A construction team led a tour inside what will be Maryland's first net-zero energy school.

A construction team led a guided tour of the new Wilde Lake Middle School Friday morning, explaining all the nuts and bolts behind what will be Maryland's first net-zero energy school.

Construction on the $26 million replacement of the old middle school began June 2015. The new school will be larger by nearly 30,000 square feet, providing space for 752 students, compared to 506 students at the old location. With about 75 percent of the construction process complete, the new school is designed to generate as much energy as it uses.

The tour began in front of the old Wilde Lake Middle School building, with Scott Washington, director of school construction for Howard County Public Schools, and construction project manager Gary Davis taking charge. Also joining on the tour was John White, director of communications for Howard County Public Schools.

Walking past construction crews unloading lockers from a truck, Washington said one step toward generating energy will be the solar panels, both on the ground and on the roof of the building.

"It's a 623-kilowatt system," he said. "The panels on the ground generate 200 kilowatts, the ones on the roof 423 kilowatts."

Putting those numbers into perspective, a 100-watt light bulb illuminated for eight hours would use 0.8 kilowatts of energy.

To reduce energy use, the school was designed to make the most use of natural lighting. Inside the building, Washington paused the tour on a staircase lit by the morning sun.

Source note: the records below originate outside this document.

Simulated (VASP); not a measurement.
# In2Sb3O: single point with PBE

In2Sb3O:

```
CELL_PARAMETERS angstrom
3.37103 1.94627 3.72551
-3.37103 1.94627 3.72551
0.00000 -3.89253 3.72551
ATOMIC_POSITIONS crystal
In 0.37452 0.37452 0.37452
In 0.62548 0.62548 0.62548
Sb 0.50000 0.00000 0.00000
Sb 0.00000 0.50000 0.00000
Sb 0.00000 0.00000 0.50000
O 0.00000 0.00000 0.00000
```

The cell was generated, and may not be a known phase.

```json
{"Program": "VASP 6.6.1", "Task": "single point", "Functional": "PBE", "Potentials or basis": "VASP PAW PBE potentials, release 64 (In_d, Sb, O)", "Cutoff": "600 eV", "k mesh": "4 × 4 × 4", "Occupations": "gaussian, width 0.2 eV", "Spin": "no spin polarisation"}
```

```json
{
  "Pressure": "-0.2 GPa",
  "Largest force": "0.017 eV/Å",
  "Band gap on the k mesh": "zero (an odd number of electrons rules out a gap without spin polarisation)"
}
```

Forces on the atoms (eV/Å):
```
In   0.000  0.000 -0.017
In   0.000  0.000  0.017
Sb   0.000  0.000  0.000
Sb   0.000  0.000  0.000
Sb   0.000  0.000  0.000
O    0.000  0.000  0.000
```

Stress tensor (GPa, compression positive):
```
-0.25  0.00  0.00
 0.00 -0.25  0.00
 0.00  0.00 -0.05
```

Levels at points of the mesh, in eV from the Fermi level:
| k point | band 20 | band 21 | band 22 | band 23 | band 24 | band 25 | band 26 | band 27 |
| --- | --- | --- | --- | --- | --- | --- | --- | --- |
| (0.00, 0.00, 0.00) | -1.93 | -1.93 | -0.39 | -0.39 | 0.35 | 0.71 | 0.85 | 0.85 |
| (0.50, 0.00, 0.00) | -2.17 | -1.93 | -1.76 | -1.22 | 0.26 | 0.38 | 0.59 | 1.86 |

"The building itself was orientated based on sun movement," he said. Pointing to the lights, Washington said they all operate on a dimmer system. The sunnier it is outside, the dimmer the lights would be. The opposite applies for rainy days. Classroom lights are equipped with motion sensors to turn off when a room is empty. The classrooms also have large windows and the school's media center sits below a large skylight.

"This major stuff helps you use what you need only when you need it," Washington said.

With the roof nearly covered in solar panels, other systems had to be relocated. Davis opened a door in one of the school's hallways to reveal one of the many heating systems. The school will use geothermal energy from 112 wells that are 412 feet deep to heat the building. The system works by piping in hot water from the bottom of the wells. A heat exchange process transfers the heat from the water into the school's control system. The water is then returned to the well to be used again.

"We're trying to use the environment to run the building," Washington said.

Washington and Davis also led the tour to instructional areas of the new school, where classrooms will have displays that show how much energy is being used. Art classrooms are conveniently located by a stage built into the cafeteria. Near the cafeteria, a small stone amphitheater has been carved out of the ground for an outdoor classroom. The gymnasium has also been fitted with soundproof panels to control the echoing in the room.

With all the details added to the new school, Davis said he was happy with the project.

"I just want students to feel proud of their school," he said.

The building is scheduled to be complete by the end of November. Student field trips to the new location will begin in December to help get them acclimated to the building. The new Wilde Lake Middle School will be open for the first day in January, after winter vacation.